The Next Economy: What’s at Stake for New York?

Bruce Katz addressed the Brookings Council at the Harvard Club in New York, outlining the unique assets the state can use to transition to the next economy.

Thank you Jim for that kind introduction… and for your sustained support and intellectual contribution to the work of Brookings and the Metropolitan Policy Program.

Six months from now this state will elect a new governor, incredibly the fourth person to occupy the office in four years.

The new governor will take office at a transformative period in our nation.

The “Great Recession” has been a wake-up call.

It unveiled an economy dangerously out of whack: frenzied with consumption, wasteful in its use of energy, more adept at increasing inequity than sharing prosperity, more successful at exacerbating rather than easing divisions between Wall Street and Main Street.

It is time to get back on track and lay the foundation for a radically different kind of growth both in New York and in the nation.

In that spirit, I will make the following propositions:

First, the shape of the next American economy must be export-oriented, low carbon, and innovation fueled. This is a vision where we export more and waste less, innovate in what matters, produce and deploy more of what we invent. This is the kind of productive and sustainable economy which must emerge from the rubble of this recession.

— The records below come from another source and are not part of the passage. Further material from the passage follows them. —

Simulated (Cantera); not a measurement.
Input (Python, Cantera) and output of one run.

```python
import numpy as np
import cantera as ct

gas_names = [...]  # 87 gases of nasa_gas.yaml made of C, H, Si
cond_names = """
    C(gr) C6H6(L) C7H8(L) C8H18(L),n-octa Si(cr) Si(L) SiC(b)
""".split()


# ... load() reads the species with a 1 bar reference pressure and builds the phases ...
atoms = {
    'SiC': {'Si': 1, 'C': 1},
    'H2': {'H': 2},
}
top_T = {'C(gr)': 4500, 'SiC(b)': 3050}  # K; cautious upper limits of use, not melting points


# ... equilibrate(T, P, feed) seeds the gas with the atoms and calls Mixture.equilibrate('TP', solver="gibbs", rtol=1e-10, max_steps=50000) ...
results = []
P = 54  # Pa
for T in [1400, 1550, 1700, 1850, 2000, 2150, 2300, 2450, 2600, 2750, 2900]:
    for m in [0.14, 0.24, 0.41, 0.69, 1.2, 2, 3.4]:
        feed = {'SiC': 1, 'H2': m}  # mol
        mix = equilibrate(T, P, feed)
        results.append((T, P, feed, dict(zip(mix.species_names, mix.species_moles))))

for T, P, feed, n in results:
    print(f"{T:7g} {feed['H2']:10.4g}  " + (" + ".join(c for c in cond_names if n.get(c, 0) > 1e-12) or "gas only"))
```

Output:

Second, New York can play in the next economy, but it requires the state to recognize the dominant roles played by the New York City metro and five other upstate areas—Buffalo, Rochester, Syracuse, Albany, and Poughkeepsie. New York is one of the most metropolitan states in the country, and it is high time it acted like one.

To build the next economy, New York must connect the macro vision to metro reality—the Macro to the Metro. The state must find creative ways, even in these difficult fiscal times, to invest in infrastructure and innovation. It must reform and restructure its post-secondary education system. And it must overhaul local government to better align with the metropolitan geography of the economy.